- Commanding Lincoln’s Navy: Union Naval Leadership During the Civil War
Stephen R. Taaffe’s Commanding Lincoln’s Navy addresses both the men who achieved squadron command in the Civil War U.S. Navy and the evolution of the philosophy that Secretary of the Navy Gideon Welles used to select them.
In 1861, U.S. Navy promotion and assignment was controlled by a system of strict seniority that was inefficient and ineffective even in peacetime. When war broke out, Welles found it as difficult to find commanders as he did to find ships. Throughout the war, Welles was able to choose his senior commanders from a small pool of Regular Navy officers—the unattractiveness of seagoing life and the lure of high rank in the Army spared the Navy from “political admirals.” The departure of the officers who “went South,” however, both shrank the pool of potential squadron commanders and forced Welles to consider the loyalty of those who remained.
A key theme is how Welles’s criteria for choosing commanders changed over time. Tightly constrained by seniority and loyalty, Welles appointed William Mervine and Silas Stringham as the first two wartime squadron commanders in May 1861. Neither Mervine, 70 years old, nor Stringham, a relative youth at 62, lasted five months. Welles, recognizing that seniority could not produce the leaders the Navy needed, had by December 1861 obtained legislation that enabled him to appoint “flag officers” without regard to seniority. Given this freedom, the Secretary increasingly chose squadron commanders based on energy, demonstrated competence, and his personal evaluation of their potential. When Congress created the rank of rear admiral in July 1862, Welles left some of the coveted slots vacant “to induce and stimulate our heroes” (p. 24).
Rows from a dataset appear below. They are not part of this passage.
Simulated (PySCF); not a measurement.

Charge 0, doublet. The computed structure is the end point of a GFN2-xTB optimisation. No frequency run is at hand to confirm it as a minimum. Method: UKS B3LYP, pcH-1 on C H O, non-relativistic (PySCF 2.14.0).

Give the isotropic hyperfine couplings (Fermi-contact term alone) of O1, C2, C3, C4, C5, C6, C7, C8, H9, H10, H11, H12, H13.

Taaffe persuasively concludes that complaining and passivity were serious black marks in Welles’s eyes, while competence and aggressiveness were highly valued. Victory kept David Glasgow Farragut in command despite his impatience [End Page 1338] with routine blockading, and David Dixon Porter’s operational successes counterbalanced his backstabbing intrigues. Operational success alone was insufficient; despite Samuel Phillips Lee’s long and successful command of the blockade of Wilmington, N.C., Welles replaced him for the December 1864 assault on Fort Fisher, suspecting that he “lacked the killer instinct” (p. 264).
Welles, Taaffe concludes, “got into the most trouble when he factored seniority and politics into his decisions” (p. 266) regarding squadron command. The appointments of John A. Dahlgren, promoted at President Abraham Lincoln’s insistence; Charles Wilkes, popular with Congress for his role in the Trent Affair; and Mervine, chosen for his seniority, support this thesis. Welles’s selections were generally good; Taaffe rates Farragut and Porter as outstanding and most others as “solid” or “generally creditable.” Samuel F. Du Pont and Dahlgren failed in battle, but even Welles’s worst choices did not “seriously [damage] the Union cause. Instead, they were merely inadequate” (p. 266).
After initially reviewing the operational and administrative problems Welles faced in 1861, Taaffe covers the events of 1861–64 in each of the Navy’s major theaters in turn. The last year of war is treated roughly chronologically. The volume is well annotated, but the author’s “primary” sources include post war articles and memoirs by and about participants. He relies heavily upon published selections of correspondence from individuals such as Du Pont and Gustavus V. Fox. While Fox’s papers in the Library of Congress are cited, the Fox collection of the New-York Historical Society is unaccountably absent.
Commanding Lincoln’s Navy provides a much-needed study of the Union Navy’s high command. It will be a welcome addition to the library of any Civil War naval historian.